Mourning the loss of Dekiwiki

In 2007 I implemented Mindtouch Dekiwiki as an internal website. I was excited by the quality of the product, the extensibility, and most importantly the active community and developer interaction.

As Mindtouch grew, they incorporated more excellent features, and were very open about the direction of the product. The developer site contained a wealth of information about release schedules, change logs and tutorials for the product. I found myself interacting with the community regularly, posting information on how to do certain things, answering questions on the forums and filing bugs. I was encouraged that employees of Mindtouch were directly interacting with the community on a daily basis.
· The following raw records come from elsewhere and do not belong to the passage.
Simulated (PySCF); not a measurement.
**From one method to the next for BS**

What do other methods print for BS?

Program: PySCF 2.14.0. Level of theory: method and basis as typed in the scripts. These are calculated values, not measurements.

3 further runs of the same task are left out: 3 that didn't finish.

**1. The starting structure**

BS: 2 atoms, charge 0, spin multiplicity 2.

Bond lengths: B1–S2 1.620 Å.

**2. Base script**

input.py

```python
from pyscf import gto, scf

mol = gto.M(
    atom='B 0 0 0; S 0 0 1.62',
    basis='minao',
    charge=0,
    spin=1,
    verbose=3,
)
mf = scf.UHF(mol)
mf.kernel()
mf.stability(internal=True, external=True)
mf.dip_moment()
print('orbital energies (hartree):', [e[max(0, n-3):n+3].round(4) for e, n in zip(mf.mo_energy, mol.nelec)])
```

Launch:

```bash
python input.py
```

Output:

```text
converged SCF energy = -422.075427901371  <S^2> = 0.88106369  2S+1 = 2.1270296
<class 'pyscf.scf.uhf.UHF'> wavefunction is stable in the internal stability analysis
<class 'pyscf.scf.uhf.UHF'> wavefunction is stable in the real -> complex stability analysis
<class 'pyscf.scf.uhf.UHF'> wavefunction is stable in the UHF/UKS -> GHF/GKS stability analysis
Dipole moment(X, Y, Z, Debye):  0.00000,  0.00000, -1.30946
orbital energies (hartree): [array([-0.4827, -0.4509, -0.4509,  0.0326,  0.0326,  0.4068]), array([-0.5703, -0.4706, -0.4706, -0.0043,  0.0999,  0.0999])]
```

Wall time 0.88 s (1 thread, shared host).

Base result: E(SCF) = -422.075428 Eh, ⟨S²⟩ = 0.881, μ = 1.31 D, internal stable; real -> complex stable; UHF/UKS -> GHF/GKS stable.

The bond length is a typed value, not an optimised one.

I don’t think the company that produced that product exists any longer. It’s been replaced by a buzzword-spewing, no-face entity who hides real information about their product behind flowery text and email signup forms. I lose a lot of interest when companies make it difficult to gather information about their product, and If you take a look at mindtouch.com you’ll find they’re one of the worst offenders. There is only a single line or two on the main page describing what the company is all about, and the product page itself is still undergoing an identity crisis with names such as Mindtouch TCS, Social Help System and just plain Mindtouch in most of the descriptions.

There is actually very little information about the product, no demo site or feature comparisions, no cost information or even licensing models. What videos there are, are hidden behind email sign-ups. As a company marketing it’s product, if you feel the need to hide what you’ve built behind a sign-up wall, you immediately make everyone who comes across it distrustful. Are they not confident enough to proudly show it off? Are they worried that the licensing model will scare people away?

The developer site is effectively dead, and so is Mindtouch Core, the open source edition of what once was Deki Wiki. Most frustrating of all is that Mindtouch Core (the open source derivative of Mindtouch) is no where to be found. Its basically impossible to find it now, which is sad considering that I remember the owners and developers passionate exclamations a few years ago that the product started as open source, would always remain open source and that it’s community would always be vital.

To be clear, I can’t really blame the leaders of Mindtouch for moving in this direction. One look at their customer list and you can see it’s a profitable transition. However I can’t help but be disappointed and a little bit betrayed. To see the excitement of the developers and of the users who are adding to the product is one thing that makes it very attractive. It tells me that the product is good enough to make people talk about it and invest time into it.

Dekiwiki, I’ll remember you fondly as I go looking for your replacement.

 

 

7 thoughts to “Mourning the loss of Dekiwiki”

  1. I too have been a Dekiwiki user for many years, and I have been watching it die a slow death. It met our needs in so many ways, but now I struggle to justify why we still use it.

    I’ve even looked briefly what it would take to extract our data and migrate, but I didn’t find anything easy.

    I look forward to hearing what you find for a replacement.

  2. I’ve been using dekiwiki for the past 4 years and just upgraded our production server to Mindtouch Core 10.1.4….didn’t have any issues. Granted we don’t use for much more than a knowledge base and document repository, but it performs flawlessly and fast on minimal hardware. I don’t deal with Mindtouch support or their website much, but I would be curious to hear about what exactly caused you to ditch it, seems okay to me.

    1. Henry, we’re still using Dekiwiki and while I mentioned finding a replacement, it’s not high priority project so I haven’t seen what is comparable.

      However my dissatisfaction with the product is less about the features and more of the direction of the product as I outlined in my post. Its a dead end, with no future and that is incredibly disappointing.

      How many products last in your environment when it has no development or community surrounding it?

  3. I had noticed the slow down in the community recently and yesterday I requested how to get licensing to activate SSO with active directory. The response was they only have their SaaS model now and no longer support Core. Though there was a recent maintenance release, I’m begging to think that will soon die off as well.

    It was a great product while it lasted and I hope something will fill the soon to be void. Until then we are still running with what we have.

    1. Zeuth, I’m still using Mindtouch Core, unchanged from when I wrote this post. My company was acquired in September 2013, and the intention is to eventually move everything over to Sharepoint.

      I’ll lost a large amount of flexibility and add-ins, but at least then I won’t have to manage the wiki.